Andy Hardy Comes Home | |
---|---|
Directed by | Howard W. Koch |
Produced by | Red Doff |
Written by | Edward Everett Hutshing Robert Morris Donley additional dialogue Harry Ruskin |
Based on | characters created by Aurania Rouverol |
Starring |
Mickey Rooney Patricia Breslin Fay Holden |
Music by | Van Alexander |
Cinematography | William W. Spencer Harold E. Wellman |
Edited by | John Baxter Rogers |
Production
company |
Fryman Enterprises
|
Distributed by | Metro-Goldwyn-Mayer |
Release date
|
22 December 1958 |
Running time
|
80 min. |
Country | United States |
Language | English |
Budget | $313,000 |
Box office | $610,000 |
Andy Hardy Comes Home is a 1958 film, the 16th and final film in the Andy Hardy series, with Mickey Rooney reprising his signature role. It was made 12 years after the previous Hardy film, and was an attempt to revive what had once been an enormously popular series. However, the film was unsuccessful, and the series did not resume.

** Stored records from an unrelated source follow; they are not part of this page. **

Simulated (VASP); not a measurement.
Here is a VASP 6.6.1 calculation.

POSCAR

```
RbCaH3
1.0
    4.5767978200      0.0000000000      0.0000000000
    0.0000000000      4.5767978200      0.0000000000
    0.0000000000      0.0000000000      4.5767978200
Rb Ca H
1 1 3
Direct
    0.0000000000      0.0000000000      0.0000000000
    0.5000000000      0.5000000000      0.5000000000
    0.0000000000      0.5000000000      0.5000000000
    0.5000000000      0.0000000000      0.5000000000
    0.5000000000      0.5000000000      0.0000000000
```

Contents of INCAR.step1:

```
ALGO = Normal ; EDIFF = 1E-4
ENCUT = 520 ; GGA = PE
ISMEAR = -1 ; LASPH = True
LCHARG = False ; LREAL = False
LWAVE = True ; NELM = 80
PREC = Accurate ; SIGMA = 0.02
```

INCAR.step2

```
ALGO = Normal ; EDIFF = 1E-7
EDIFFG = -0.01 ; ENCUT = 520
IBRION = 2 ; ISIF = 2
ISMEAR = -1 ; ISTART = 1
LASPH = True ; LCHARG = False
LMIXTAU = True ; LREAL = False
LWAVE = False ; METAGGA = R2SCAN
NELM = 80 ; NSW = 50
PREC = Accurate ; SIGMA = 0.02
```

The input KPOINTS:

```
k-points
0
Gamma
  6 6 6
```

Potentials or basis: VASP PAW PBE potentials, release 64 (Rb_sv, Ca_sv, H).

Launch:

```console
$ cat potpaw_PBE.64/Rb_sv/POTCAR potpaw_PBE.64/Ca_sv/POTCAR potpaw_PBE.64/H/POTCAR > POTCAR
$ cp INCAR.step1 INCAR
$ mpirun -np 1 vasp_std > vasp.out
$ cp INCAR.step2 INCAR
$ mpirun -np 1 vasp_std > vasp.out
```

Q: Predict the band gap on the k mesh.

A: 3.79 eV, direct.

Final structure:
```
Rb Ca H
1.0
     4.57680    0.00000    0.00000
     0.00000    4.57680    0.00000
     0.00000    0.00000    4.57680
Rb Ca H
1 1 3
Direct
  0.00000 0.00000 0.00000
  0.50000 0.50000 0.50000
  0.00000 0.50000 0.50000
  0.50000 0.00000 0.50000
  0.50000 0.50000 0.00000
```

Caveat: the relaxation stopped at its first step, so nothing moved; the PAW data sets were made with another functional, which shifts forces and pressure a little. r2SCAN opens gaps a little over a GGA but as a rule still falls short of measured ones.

Returning to his hometown of Carvel after several years' absence, Andrew "Andy" Hardy (Mickey Rooney), now a high-flying West Coast lawyer, reminiscences about his past (with flashbacks to his earlier filmed exploits alongside Judy Garland and Esther Williams et al.) and reconnects with his mother, aunt, sister (returning co-stars Fay Holden, Sara Haden and Cecilia Parker respectively) and nephew Jimmy (Johnny Weissmuller, Jr.) as he attempts to convince the skeptical townsfolk to let his company build a factory there.
When his plan to buy land from his old friend Beezy (now played by Rooney's TV co-star Joey Forman) runs into difficulty, Andy brings his wife, Jane, (Patricia Breslin) and two children, Andy Jr. (played by Rooney's real-life son Teddy) and Cricket, to bolster his resolve, and to help him live up to the lessons instilled in him by his late father.
While all seems lost, the closing moments re-position the resurrected series for a new set of Andy Hardy movies, but these never materialized.
Songwriter Robert Donley and journalist Edward Hushting wrote an original Andy Hardy synopsis on "spec" and brought it to Rooney's agent, Red Doff. He showed it to Rooney, who was enthusiastic, and they pitched the project to MGM as a co-production with Rooney's own company, Fryman Enterprises. The studio, then under the control of Joseph Vogel agreed to make the film.
"We feel it's time for another Hardy picture," said Doff. "Time for a good, warm, wholesome family comedy - no violence, no monsters, no sex! There are millions who have seen and loved the Hardys - and who would like to see them again. And there are millions who never saw them on the big screen but who are being presold by seeing them on TV. People like things nostalgic. We believe they'll be curious to see a re-creation of what they loved 15 and 20 years ago."